In William Golding's Lord of the Flies, how did the boys' values change?Can you give me 3 examples of it? Thank you!
In William Golding’s Lord of the Flies, a group of stranded boys must survive on their own on a tropical island. Without any sort of adult supervision their relationships disintegrate and they end of forming two competing groups that exhibit different values.
The group led by Ralph tries to hold on to the values of the boys’ past. Jack’s group, however, begins to revert back to a more primitive lifestyle. Their values become what we would call the values of “savages.” They begin to lose the attributes that we would associate with civilized society and cultural development.
We see how the values of Jack’s group have changed in several ways in the book. The boys in this group become hunters, and, as such, they begin to show a primitive, ritualistic behavior, chanting:
Kill the pig! Cut his throat! Kill the pig! Bash him in!'"
This chanting signifies a reversion back to an earlier kind of human being, away from the refined schoolboy that they all were when they arrived on the island. It draws on the power of the single-minded group, rather than the rule of law.
Later, the ritualized behavior results in the death of Simon, who is “mistaken” for the beast by the frenzied boys. In reality, it is probably not a mistake, as Simon represents what is truly good in the society they have left behind. The boys do not want someone like Simon in their midst any longer.
Finally, the boys in Jack’s group become brutal and ruthless. The hated Piggy, who tries so hard to hold on to the conch as a symbol of civilization and order, is murdered:
The rock struck Piggy a glancing blow from chin to knee; the conch exploded into a thousand white fragments and ceased to exist.

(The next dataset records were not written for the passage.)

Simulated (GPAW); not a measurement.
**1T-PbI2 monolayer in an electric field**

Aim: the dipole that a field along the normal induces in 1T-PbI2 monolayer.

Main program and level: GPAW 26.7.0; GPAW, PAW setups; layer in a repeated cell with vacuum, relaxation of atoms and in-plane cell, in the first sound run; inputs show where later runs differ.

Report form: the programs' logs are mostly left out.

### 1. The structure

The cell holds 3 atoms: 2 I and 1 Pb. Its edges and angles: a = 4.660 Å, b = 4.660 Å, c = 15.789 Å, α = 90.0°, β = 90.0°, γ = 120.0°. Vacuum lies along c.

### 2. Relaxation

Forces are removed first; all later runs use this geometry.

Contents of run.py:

It is no accident that Piggy and the conch are destroyed in the same incident. The boys in Jack’s group do not want Piggy around—he is a reminder of the life they have left behind. And, they don’t want the conch, which is supposed to give group members the right to speak at meetings. They have replaced “rules,” which the conch represents, with raw power. Now, if one is strong enough to do something, they can do it without having to adhere to the established rules of society.